I’ve been spending too much time away from baseball recently. I started a new job, my free time plummeted, and I’ve missed more games than I care to admit. Soon, though, I’ll sit myself down in front of a television to happily watch game after game of October magic.

Baseball is unique among the major sports for the randomness of its playoff format. The Golden State Warriors have already been crowned 2018 NBA champions by many, and the NFL has a shortlist of teams that can actually compete for a championship. In baseball though, any team that reaches the postseason has a legitimate chance of bringing home the World Series trophy. I know this reality grates on many baseball fans — after all, it seems weird that the best teams in the league have nothing more than a puncher’s chance.

Today, I’d pick the Cleveland Indians as the most likely team to win the World Series. Their pitching staff is obscenely good, and the recent 22-game win streak serves as a reminder of just how good this team was last year. The best way to get over blowing a 3–1 lead in the World Series is to avenge that defeat the next year (sidenote: a 3–1 lead in baseball is nothing like that same figure in basketball). However, picking any team to win the world series right after I expounded on the inherent randomness of the sport feels weird. Cleveland is probably the best team in the entire league right now after the Los Angeles Dodgers’ recent woes, but (to use a cliche) anything can happen in October.

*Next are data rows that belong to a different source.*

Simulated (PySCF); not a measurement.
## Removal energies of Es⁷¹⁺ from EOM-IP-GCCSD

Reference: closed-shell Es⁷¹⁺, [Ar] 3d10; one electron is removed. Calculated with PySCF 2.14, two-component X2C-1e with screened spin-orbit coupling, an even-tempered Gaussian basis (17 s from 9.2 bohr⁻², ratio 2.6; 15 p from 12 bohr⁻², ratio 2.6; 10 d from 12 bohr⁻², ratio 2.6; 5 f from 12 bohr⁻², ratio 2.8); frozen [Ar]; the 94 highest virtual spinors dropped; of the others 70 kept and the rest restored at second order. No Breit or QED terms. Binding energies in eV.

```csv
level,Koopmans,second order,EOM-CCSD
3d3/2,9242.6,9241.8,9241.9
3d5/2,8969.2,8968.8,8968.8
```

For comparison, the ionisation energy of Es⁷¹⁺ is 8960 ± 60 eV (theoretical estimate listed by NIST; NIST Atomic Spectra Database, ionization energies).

Cleveland is also playing in what looks like the most interesting half of the league right now. The Cubs don’t have the same sense of wonder and fun that they did last year, and the Dodgers look like a shell of their former selves. A Cubs/Dodgers or Nationals/Dodgers NLCS would be a lot of fun, but some of these teams need to start playing a high level once again before that happens. In the American League, the Indians are just one of three elite division leaders. The Boston Red Sox and Houston Astros also look primed for strong postseasons, and the New York Yankees are lurking in the shadows as well.

The Yankees might be the most interesting team out of this bunch. New York has recovered from its midseason woes and is now a respectable team on all fronts. Aaron Judge looks like an elite player again, and the pitching staff, while not as good as Cleveland’s, is good enough to keep any series competitive. However, the Yankees are all but locked in to a one-game playoff with the Minnesota Twins, a vastly inferior team that has a chance to wipe out 162 games in nine innings. You can probably guess from my tone that I’m a Yankees fan, and I can feel a one-run loss in the Wild-Card game coming from weeks away.

But no matter what happens the AL Wild Card Game, I can’t wait to watch playoff baseball again. The importance of any one game can get lost over a season that makes every team play 162, but the playoffs make every inning, every at bat, and every pitch feel significant. The energy in every park rivals the intensity in any stadium or arena around the world, and the games are a joy to watch. Playoff baseball is almost here, and I can’t wait for it.